THE ATTORNEY GENERAL

said, that if such a thing was already a larceny, it would still remain so under this Bill.

Amendment, by leave, withdrawn.

Clause, as amended, ordered to stand part of the Bill.

Clause 33 (Breach of duty by returning officer. See 2 & 3 Will. 4. c. 45. s. 76. 2 & 3 Will. 4. c. 65. s. 38).

MR. CHARLEY

moved an Amendment, providing that the penalty should be increased from £100 to £500.

MR. W. E. FORSTER

pointed out that this clause only provided a penalty for such breaches of duty as were not already dealt with under the other clauses. The other and larger penalties imposed by the Bill would also be in force.

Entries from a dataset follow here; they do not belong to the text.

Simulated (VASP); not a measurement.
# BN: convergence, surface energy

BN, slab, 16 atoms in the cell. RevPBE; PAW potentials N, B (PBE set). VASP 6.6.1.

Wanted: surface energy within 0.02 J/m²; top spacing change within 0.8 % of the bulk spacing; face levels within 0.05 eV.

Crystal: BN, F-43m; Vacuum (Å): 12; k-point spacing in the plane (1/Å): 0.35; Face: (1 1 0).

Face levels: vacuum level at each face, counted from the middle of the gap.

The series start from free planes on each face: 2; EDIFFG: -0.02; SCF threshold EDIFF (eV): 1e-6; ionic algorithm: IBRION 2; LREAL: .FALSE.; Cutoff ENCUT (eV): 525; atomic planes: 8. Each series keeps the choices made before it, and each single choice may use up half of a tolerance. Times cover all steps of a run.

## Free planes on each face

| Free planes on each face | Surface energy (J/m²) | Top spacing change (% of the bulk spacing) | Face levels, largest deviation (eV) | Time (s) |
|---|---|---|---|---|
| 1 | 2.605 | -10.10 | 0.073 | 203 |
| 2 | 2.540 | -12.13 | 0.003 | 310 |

Amendment, by leave, withdrawn.

Clause agreed to.

Clause 34 (Public notice by returning officer).

MR. BRUEN

moved that notice should be given in one "or more" newspapers.

Amendment agreed to.

Clause agreed to.

Clauses 35 to 37, inclusive, agreed to.

Clause 38 (Disqualifications of returning officers).

MR. GOLDNEY

said, he thought there would be some difficulty with regard to the sheriffs in those cities which were counties of themselves, the sheriffs therein being the returning officers.

THE ATTORNEY GENERAL

believed there would be no alteration made by the Bill in the existing law.

Clause agreed to.

Clauses 39 to 42, inclusive, agreed to.

Clause 43 (Definition of returning officer).

MR. DIXON

moved, in sub-section b, line 36, leave out from "but acting with the assessors" to the end of the subsection, and insert in lieu thereof— And that section forty-three of the Municipal Corporation Act, fifth and sixth of William the Fourth, chapter seventy-six, which provides for the election of ward assessors shall be and is hereby repealed, and so much of the said Act as requires Municipal Elections to be holden before assessors or their deputies shall not extend to Municipal Elections holden after the passing of this Act.

MR. W. E. FORSTER

said, he thought the words of the Amendment would go further than was necessary, and undertook to prepare a proper repealing section.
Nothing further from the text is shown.